India’s civil rights network, National Alliance of People’s Movements (NAPM), along with more than 400 civil society groups, movements, activists, academics and concerned citizens have come together to write to the Union Environment Minister, the Union Tribal Affairs Minister and the Chief Minister, Odisha, calling upon them to immediately intervene and halt all mining activities in the already heavily polluted Kulda mines area, in the Sundargarh district.
Appealing to put a stop to the clearance process for further expansion until all environmental compliances are in place and withdrawal of pending charges against the villagers protesting the mining expansion, the letter follows the arrest of 16 Adivasi activists and leaders for protesting, along with 5,000 villagers, the recent recommendation of the Expert Appraisal Committee (EAC) of the Ministry of Environment, Forests and Climate Change (MoEFCC) for a further expansion of the Kulda mines.
The letter alleges, the committee made the recommendation despite severe opposition from the affected local Adivasi communities living in 45 villages, many of them belonging to the Particularly Vulnerable Tribal Groups (PVTGs). Although those arrested were bailed out after a few days, fellow activists have conveyed concerns about physical assaults by police, death threats and even false charges of ‘attempt to murder’ under Sec 307 IPC, it adds.

Text:

National Alliance of People’s Movements (NAPM), along with the other undersigned civil society groups, movements, activists, academics and concerned citizens, strongly condemn the recent arrests of 16 Adivasi activists and leaders who were part of the peaceful protests organized by numerous villagers against the expansion of coal mining activities at Kulda Mines in Sundargarh district of Odisha on February 14.

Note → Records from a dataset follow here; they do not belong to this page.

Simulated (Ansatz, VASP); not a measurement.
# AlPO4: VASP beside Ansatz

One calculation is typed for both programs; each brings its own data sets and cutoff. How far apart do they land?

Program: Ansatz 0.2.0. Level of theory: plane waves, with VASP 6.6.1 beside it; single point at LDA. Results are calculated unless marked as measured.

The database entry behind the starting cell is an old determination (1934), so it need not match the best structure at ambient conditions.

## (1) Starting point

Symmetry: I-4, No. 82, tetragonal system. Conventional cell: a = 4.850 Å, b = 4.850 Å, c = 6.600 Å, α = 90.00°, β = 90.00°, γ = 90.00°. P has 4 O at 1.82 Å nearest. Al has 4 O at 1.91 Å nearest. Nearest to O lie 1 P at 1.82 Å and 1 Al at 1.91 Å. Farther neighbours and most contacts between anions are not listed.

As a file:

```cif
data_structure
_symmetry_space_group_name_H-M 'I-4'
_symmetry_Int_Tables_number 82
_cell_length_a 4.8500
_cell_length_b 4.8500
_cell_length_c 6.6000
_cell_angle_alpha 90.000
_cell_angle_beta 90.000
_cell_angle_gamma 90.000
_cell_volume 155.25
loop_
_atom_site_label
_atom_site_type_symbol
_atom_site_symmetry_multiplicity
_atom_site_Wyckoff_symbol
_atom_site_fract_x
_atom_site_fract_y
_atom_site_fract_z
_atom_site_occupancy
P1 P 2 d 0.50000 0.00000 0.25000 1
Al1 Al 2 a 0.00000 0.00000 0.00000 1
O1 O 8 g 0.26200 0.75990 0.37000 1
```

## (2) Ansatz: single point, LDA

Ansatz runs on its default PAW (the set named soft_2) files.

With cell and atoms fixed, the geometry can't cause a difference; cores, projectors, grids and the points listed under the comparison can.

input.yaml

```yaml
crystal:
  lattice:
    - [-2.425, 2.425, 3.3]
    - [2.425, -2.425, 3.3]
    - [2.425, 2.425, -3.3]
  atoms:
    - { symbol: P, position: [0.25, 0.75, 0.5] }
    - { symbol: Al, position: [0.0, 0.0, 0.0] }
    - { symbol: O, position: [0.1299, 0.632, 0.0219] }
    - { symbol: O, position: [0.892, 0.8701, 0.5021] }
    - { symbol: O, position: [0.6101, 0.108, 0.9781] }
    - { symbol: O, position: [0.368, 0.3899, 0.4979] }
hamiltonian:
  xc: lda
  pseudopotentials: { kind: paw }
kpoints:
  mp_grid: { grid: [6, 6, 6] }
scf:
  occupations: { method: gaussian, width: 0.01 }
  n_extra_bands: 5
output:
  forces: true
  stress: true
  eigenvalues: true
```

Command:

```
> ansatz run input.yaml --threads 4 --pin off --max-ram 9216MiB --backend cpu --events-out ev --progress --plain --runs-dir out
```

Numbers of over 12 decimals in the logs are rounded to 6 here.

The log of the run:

We urge you to immediately halt all mining activities in the already heavily polluted Kulda Mines area and stop to the clearance process for further expansion until all environmental compliances are in place and withdraw pending charges against the villagers protesting the mining expansion.
While it is learnt that they are now out on bail, fellow activists also convey concerns about physical assaults by police, death threats and even false charges of ‘attempt to murder’ under Sec 307 IPC. Adivasi communities and others, from 45 villages (9 panchayats) in the Hemagir block of Sundargarh district, home to Khadiya, Oram, Gond and other communities, have been staging continuous protests since the news of recent expansion recommendation made by the Expert Appraisal Committee (EAC) of MoEFCC on January 19, 2021.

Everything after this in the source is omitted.